As the mercury rises this summer, customers are looking for ways to keep their electricity bills down. Pacific Gas and Electric Company (PG&E) offers simple ways to beat the heat and lower air conditioner costs as we move through the ‘dog days’ of summer throughout the region.
Across the country, home cooling costs account for a large percentage of residential electricity usage, according to the U.S. Energy Information Administration. And many AC units are working around the clock to keep temperatures indoors cool and comfortable across parts of Northern and Central California.
Weather and the climate zones where customers live impact AC usage and monthly energy bills. PG&E encourages customers to consider easy ways to lower AC costs and still stay cool indoors this summer.
Use ceiling fans: Fans keep air circulating, allowing the thermostat to be raised several degrees while staying just as comfortable. However, remember to turn them off when leaving. Fans move air, not cool it, so they waste energy if left on when no one is at home or work.
Shade and clear the area around the AC unit: Keep outside AC equipment shaded to keep the system cooler, while ensuring the air flow isn’t blocked. Also, keep the area around the AC system clear and free of overgrown vegetation or other items that could impact equipment efficiency.
Reduce sunlight: Sunlight streaming in through windows can raise the inside temperature of homes and businesses. Planting shade trees outside windows can curb encroaching sunlight. Blackout shades or curtains are another low-cost option.
Replace filters as needed: Dirty air filters make your air conditioner work harder to circulate the air. Clean and/or replace air filters monthly to improve energy efficiency and reduce costs.

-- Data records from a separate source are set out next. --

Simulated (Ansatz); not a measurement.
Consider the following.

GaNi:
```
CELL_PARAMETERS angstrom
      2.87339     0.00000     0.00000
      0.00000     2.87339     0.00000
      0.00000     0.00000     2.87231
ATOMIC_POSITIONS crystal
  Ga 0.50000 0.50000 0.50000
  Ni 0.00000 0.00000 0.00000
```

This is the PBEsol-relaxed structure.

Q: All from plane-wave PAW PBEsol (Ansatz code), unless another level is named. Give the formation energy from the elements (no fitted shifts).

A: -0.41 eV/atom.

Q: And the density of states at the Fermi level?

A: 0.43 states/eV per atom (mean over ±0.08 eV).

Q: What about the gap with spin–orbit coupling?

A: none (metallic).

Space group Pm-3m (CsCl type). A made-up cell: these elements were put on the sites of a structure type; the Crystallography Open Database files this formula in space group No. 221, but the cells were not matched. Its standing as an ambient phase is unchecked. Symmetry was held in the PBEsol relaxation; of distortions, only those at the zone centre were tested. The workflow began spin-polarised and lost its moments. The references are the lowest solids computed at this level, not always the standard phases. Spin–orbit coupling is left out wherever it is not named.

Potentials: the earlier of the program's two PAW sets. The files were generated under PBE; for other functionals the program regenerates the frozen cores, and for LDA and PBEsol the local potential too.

Avoid cooking indoors: During times of extreme heat, consider using low-heat emitting appliances like microwaves and crock-pots. Cooking with an oven or on a stovetop generates more heat, which strains AC systems. Reduce energy usage by cooking or grilling outside.
“The harder the air conditioner works, the greater the energy cost. We want our customers to know there are simple and inexpensive ways to prevent their monthly energy bill from spiking during hot summer months,” said Vincent Davis, senior director of customer energy solutions at PG&E.
Pacific Gas and Electric Company, a subsidiary of PG&E Corporation (NYSE:PCG), is one of the largest combined natural gas and electric energy companies in the United States. Based in San Francisco, with more than 23,000 employees, the company delivers energy to nearly 16 million people in Northern and Central California. For more information, visit www.pge.com/.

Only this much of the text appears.